You are viewing a plain text version of this content. The canonical link for it is here.

Posted to user@hive.apache.org by Aditya Rao <ad...@gmail.com> on 2013/02/18 15:15:11 UTC

Using HiveJDBC interface

Hi,

I've just recently started using Hive and I'm particularly interested about
the capabilities of the HiveJDBC interface. I'm writing an simple
application that aims to use the Hive JDBC driver to submit hive queries.
My end goal is to be able to create multiple connections using the
Hive JDBCdriver and submit queries concurrently.

I came across a few issues in the mailing list and in JIRA related to
issuing concurrent requests to the hive server (explained here https://cwiki
.apache.org/Hive/hiveserver2-thrift-api.html) . I would like to know if
anyone has suggestions/guidelines regarding best practices to work around
this problem? Apart from restricting to a single query at a time, are there
any other known pitfalls that one should keep an eye out when using the
HiveJDBC interface.

Thanks,

Aditya

Re: Using HiveJDBC interface

Posted by Aditya Rao <ad...@gmail.com>.

Thanks for the tips. I would think #2 works well when you are setting
hiveconf variables that are isolated to your query. I have instances in my
scripts where I need to set hadoop properties before executing a query. For
example setting the number of reducers using

set mapred.reduce.tasks=50

Without the concept of a session in HiveServer, won't setting hadoop
configurations like the one above effect all queries that are being
submitted concurrently?

Also, how do you tackle conflicts with tables stored in the meta store?

Aditya



On Mon, Feb 18, 2013 at 8:09 PM, Edward Capriolo <ed...@gmail.com>wrote:

> I personally do not find it a large problem.
>
> 1) have multiple backend hive thrift servers with ha-proxy in front
> 2) don't use varaible names like "x" use "myprocess1.x" to remove
> possible collisions
> 3) experiment with hivethrift2
> 4) dont use zk locking + thrift (it leaks as far as I can tell (older
> versions))
>
> Really #2 solve the problem mentioned on the wiki page. There are
> other subtle issues, but all in all it works pretty well.
>
> Edward
>
> On Mon, Feb 18, 2013 at 9:15 AM, Aditya Rao <ad...@gmail.com> wrote:
> > Hi,
> >
> > I've just recently started using Hive and I'm particularly interested
> about
> > the capabilities of the HiveJDBC interface. I'm writing an simple
> > application that aims to use the Hive JDBC driver to submit hive
> queries. My
> > end goal is to be able to create multiple connections using the Hive JDBC
> > driver and submit queries concurrently.
> >
> > I came across a few issues in the mailing list and in JIRA related to
> > issuing concurrent requests to the hive server (explained here
> > https://cwiki.apache.org/Hive/hiveserver2-thrift-api.html) . I would
> like to
> > know if anyone has suggestions/guidelines regarding best practices to
> work
> > around this problem? Apart from restricting to a single query at a time,
> are
> > there any other known pitfalls that one should keep an eye out when using
> > the HiveJDBC interface.
> >
> > Thanks,
> >
> > Aditya
>

Re: Using HiveJDBC interface

Posted by Edward Capriolo <ed...@gmail.com>.

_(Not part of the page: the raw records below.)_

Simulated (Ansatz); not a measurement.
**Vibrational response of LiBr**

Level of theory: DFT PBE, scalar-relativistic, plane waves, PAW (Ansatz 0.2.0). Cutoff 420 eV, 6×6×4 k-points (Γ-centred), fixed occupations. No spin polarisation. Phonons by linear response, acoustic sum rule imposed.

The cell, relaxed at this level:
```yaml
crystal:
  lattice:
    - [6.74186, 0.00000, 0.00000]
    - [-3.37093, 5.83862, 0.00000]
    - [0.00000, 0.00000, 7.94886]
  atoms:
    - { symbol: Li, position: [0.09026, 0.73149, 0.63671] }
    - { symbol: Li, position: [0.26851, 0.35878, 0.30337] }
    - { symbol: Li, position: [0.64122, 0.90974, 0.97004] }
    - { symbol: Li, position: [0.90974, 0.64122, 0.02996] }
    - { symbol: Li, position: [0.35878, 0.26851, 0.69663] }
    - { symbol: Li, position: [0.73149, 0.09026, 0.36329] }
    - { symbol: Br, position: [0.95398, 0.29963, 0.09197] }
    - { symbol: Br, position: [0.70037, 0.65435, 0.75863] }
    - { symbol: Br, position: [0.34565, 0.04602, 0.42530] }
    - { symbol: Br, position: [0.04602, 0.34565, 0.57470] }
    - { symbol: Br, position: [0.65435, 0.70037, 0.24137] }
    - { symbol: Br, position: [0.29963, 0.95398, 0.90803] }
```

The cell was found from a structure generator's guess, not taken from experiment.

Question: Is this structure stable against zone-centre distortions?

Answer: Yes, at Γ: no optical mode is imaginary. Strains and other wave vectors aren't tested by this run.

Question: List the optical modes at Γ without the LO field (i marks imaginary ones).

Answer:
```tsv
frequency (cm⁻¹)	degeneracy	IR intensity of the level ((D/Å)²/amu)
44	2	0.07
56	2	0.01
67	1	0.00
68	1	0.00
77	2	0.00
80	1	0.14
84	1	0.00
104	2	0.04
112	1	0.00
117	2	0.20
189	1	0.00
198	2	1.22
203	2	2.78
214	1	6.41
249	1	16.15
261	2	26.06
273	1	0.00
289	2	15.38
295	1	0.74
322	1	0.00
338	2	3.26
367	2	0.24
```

I personally do not find it a large problem.

1) have multiple backend hive thrift servers with ha-proxy in front
2) don't use varaible names like "x" use "myprocess1.x" to remove
possible collisions
3) experiment with hivethrift2
4) dont use zk locking + thrift (it leaks as far as I can tell (older versions))

Really #2 solve the problem mentioned on the wiki page. There are
other subtle issues, but all in all it works pretty well.

Edward

On Mon, Feb 18, 2013 at 9:15 AM, Aditya Rao <ad...@gmail.com> wrote:
> Hi,
>
> I've just recently started using Hive and I'm particularly interested about
> the capabilities of the HiveJDBC interface. I'm writing an simple
> application that aims to use the Hive JDBC driver to submit hive queries. My
> end goal is to be able to create multiple connections using the Hive JDBC
> driver and submit queries concurrently.
>
> I came across a few issues in the mailing list and in JIRA related to
> issuing concurrent requests to the hive server (explained here
> https://cwiki.apache.org/Hive/hiveserver2-thrift-api.html) . I would like to
> know if anyone has suggestions/guidelines regarding best practices to work
> around this problem? Apart from restricting to a single query at a time, are
> there any other known pitfalls that one should keep an eye out when using
> the HiveJDBC interface.
>
> Thanks,
>
> Aditya